Time Coming For Commercial Mortgage Market To Stand On Its Own
March 18 2010 - 4:38PM
Dow Jones News
The Federal Reserve on Friday will conduct the last round of
purchases of existing commercial mortgages, marking the end of a
government program designed to buoy markets and boost investor
confidence in securities that have been battered since the
financial crisis in 2008.
The end of this part of the Term Asset-Backed Securities Loan
Facility, or TALF, leaves a corner of the commercial mortgage
market on its own, and investors won't see new deals until later in
the year, when regulators are expected to provide more clarity on
securitization.
While the Fed's role has been small relative to other
programs--the central bank has granted only $11 billion in loan
requests since last June--the impact has been much larger in a
sector still in the throes of a painful correction.
"TALF provided psychological support for the market," said
Darrell Wheeler, head of commercial mortgages at Amherst
Securities. "It served its purpose at the time it was needed."
TALF initially was set up to restart the issuance of
asset-backed securities. The Fed extended it to both new and old
commercial mortgages at the behest of the industry, which was
grappling with frozen markets in 2008 and early 2009. The bleak
outlook and a lack of capital and deals prompted the sector to seek
succor from the central bank. The continued lack of activity and
rising concerns about the impact of unemployment on retail and
office properties late summer last year prompted the Fed to extend
the program.
Investors say the market has thawed appreciably after the
government started to buy these instruments under TALF, helping to
reduce risk premiums in the secondary market. The easing of risk
encouraged issuers to offer the first commercial mortgage bond in
more than 18 months last November from Developers Diversified
Realty.
Under the aegis of TALF, that deal was oversubscribed and two
additional deals were offered in quick succession to tap the
residual investor interest.
There has been little else since then, but investor attitudes
have brightened since the dark days of spring 2009 and there is
more confidence that the $770 billion market will be able to
recover on its own.
Still, one question may yet delay new CMBS deals: That is the
matter of whether issuers need to retain a stake in the deal,
Wheeler said. In the past there was no requirement do so, prompting
criticism that the lack of a stake in a deal encouraged banks to
sell deals they wouldn't hold in their own portofolios.
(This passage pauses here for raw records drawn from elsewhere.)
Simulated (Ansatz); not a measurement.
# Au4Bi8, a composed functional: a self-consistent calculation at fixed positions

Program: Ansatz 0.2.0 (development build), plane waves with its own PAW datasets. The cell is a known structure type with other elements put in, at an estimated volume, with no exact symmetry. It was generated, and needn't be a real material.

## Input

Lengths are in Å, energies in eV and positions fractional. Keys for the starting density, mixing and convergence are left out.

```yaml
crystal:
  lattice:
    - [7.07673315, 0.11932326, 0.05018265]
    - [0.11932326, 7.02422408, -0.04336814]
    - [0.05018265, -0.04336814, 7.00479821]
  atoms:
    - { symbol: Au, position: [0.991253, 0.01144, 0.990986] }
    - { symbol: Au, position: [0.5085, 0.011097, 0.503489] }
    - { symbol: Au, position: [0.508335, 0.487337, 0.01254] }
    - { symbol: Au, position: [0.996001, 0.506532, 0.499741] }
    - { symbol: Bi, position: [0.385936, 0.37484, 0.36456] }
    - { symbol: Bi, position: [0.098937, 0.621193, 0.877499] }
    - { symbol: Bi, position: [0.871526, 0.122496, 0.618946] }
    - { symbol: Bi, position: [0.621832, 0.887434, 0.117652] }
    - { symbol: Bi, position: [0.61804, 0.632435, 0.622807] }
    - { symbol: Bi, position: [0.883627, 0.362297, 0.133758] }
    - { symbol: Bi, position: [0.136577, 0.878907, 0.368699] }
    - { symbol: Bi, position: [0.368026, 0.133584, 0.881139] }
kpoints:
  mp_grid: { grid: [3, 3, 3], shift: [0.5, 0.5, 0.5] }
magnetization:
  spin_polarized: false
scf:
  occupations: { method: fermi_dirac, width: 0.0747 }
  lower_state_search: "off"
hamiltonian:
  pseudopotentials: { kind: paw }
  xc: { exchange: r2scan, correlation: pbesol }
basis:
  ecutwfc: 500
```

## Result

"This lack of clarity is limiting loan origination to the
largest banks who have the capacity to hold these loans on balance
sheets if they can't securitize them," Wheeler said.
Sentiment in the secondary market where exisiting deals are
traded is better, though much of the confidence stems from lower
prices. Even though the oulook for the sector remains dim with
rising delinquencies and falling property prices, interest from
both traditional and non-traditional investors has ramped up.
Many see these bonds, with built-in cushions to protect
investors in the event of default, are seen as safer investment
options. They also are attractive given that their prices are much
cheaper than comparable assets in other classes, and with yields on
top-rated bonds between 7% and 12%.
Roger Bayston, a senior vice president at Franklin Templeton
Fixed Income, said his company continues to hold commercial
mortgages.
He added that price dislocations in the market opened up buying
opportunities, especially among lower-rated tranches.
While TALF helped jumpstart consumer-related asset-backed
issuance, additional complexities of pooling commercial loans, the
longer terms of those loans, and the continued deterioration of the
fundamentals backing those loans, made the program much less
effective, Bayston said.
"TALF is no longer a big factor, and doesn't have much influence
in new issue CMBS," he said.
So it's unlikely that there will be another request to extend
the program for new issues beyond the June deadline.
"Six months ago, it was important to extend the deadline on TALF
for new issues. Now the market has moved on," Wheeler said.